The move has been a long time coming. Regulation in the global crypto space is highly fragmented, with many leading finance markets (such as the UK, Europe and the US) still lagging behind when it comes to introducing and enforcing a coherent regulatory framework for digital assets. Others, such as Switzerland, the UAE, Singapore, Hong Kong and Japan have been more proactive on a regulatory level, while off-shore centres such as the Cayman Islands, Bermuda and Gibraltar have also attracted business by creating their own legal frameworks – meaning that much activity has been siphoned away from mainstream markets.
The US, although it has made some progress (for example, with the release in March 2022 of its Executive Order outlining a government-wide approach to digital assets risk and regulation), has suffered from a fragmented approach, with its dual state and federal banking system often moving at different speeds, while Congress has been slow to make any final decisions and a comprehensive regulatory framework still looks to be some way off.

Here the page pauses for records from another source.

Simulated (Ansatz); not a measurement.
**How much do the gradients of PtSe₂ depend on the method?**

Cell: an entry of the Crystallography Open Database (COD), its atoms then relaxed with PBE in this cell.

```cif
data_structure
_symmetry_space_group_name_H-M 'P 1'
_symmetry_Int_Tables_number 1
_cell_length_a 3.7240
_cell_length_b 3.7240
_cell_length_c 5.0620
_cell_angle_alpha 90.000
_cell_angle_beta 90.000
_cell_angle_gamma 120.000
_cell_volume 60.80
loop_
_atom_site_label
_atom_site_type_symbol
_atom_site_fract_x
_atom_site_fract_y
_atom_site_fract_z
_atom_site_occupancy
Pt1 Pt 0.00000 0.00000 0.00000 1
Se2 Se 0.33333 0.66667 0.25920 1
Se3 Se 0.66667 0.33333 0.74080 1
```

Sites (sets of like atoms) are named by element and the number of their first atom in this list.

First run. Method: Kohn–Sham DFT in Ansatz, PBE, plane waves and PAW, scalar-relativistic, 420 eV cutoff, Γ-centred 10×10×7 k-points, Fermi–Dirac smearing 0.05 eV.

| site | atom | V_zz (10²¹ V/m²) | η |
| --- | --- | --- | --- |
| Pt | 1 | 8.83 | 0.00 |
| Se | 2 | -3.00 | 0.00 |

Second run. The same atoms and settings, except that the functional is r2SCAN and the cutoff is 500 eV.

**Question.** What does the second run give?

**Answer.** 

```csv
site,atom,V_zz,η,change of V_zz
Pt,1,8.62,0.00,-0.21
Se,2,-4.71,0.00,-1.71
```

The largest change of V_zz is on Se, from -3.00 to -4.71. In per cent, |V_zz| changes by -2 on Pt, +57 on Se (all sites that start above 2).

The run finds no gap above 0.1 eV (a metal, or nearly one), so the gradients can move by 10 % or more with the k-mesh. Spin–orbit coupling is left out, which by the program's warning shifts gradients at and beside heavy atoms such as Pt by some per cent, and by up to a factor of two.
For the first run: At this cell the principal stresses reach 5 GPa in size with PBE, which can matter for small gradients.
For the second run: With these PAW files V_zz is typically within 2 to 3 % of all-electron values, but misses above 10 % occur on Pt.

Europe has got somewhat further – both France and Germany already have regulatory crypto frameworks in place, while the European Commission is currently in the advanced stages of finalising the EU-wide Markets in Crypto-Assets Regulation (MicA), originally proposed in 2020. The first cross-jurisdictional regulatory and supervisory framework for crypto-assets, MiCA is expected to come into force by 2024 and aims to ensure legal clarity, consumer and investor protection, market integrity and financial stability with a consistent approach across all member states.
The UK’s previous approach to crypto regulation has been cautious – activity is currently not regulated by the Financial Conduct Authority (FCA), although providers can apply to register under its anti-money laundering and counter-terrorist financing regimes. The FCA has been highly reticent in approving applications, however – according to minutes from the a Treasury Committee meeting on 26 January, 85% of crypto firms applying for digital registration failed to meet the minimum standards.
“We are in the middle of an inquiry into crypto regulation and these statistics have not disabused us of the impression that parts of this industry are a ‘Wild West’,” said Harriett Baldwin MP and chair of the Treasury Committee.
Some market participants have complained that this heavy-handed approach has stifled innovation, although the FCA has hit back, pointing out that the majority of submissions are of poor quality, with only 5% progressing on the first attempt at 73% being withdrawn or failed – the most significant number ever seen when addressing a new remit.
Some way to go
Looking ahead, the latest proposals would seem to have been received as broadly positive.
“We welcome the Treasury and FCA’s commitment to providing regulatory clarity for the digital asset space in the UK… It should help institutions gravitate towards the UK,” said Taylor Cable, managing director of Cowen Digital Europe, speaking to The TRADE.
“It’s far and away the right move to approach it in a similar way to tradfi – the market has been begging for clarity.”
However, those at the coalface are still cautious, and few are yet ready to put their money where their mouths are. According to the latest JP Morgan e-trading survey, released today, almost three quarters (72%) of traders surveyed have “no plans” to trade crypto, while just 15% expect to trade any digital assets within the next five years.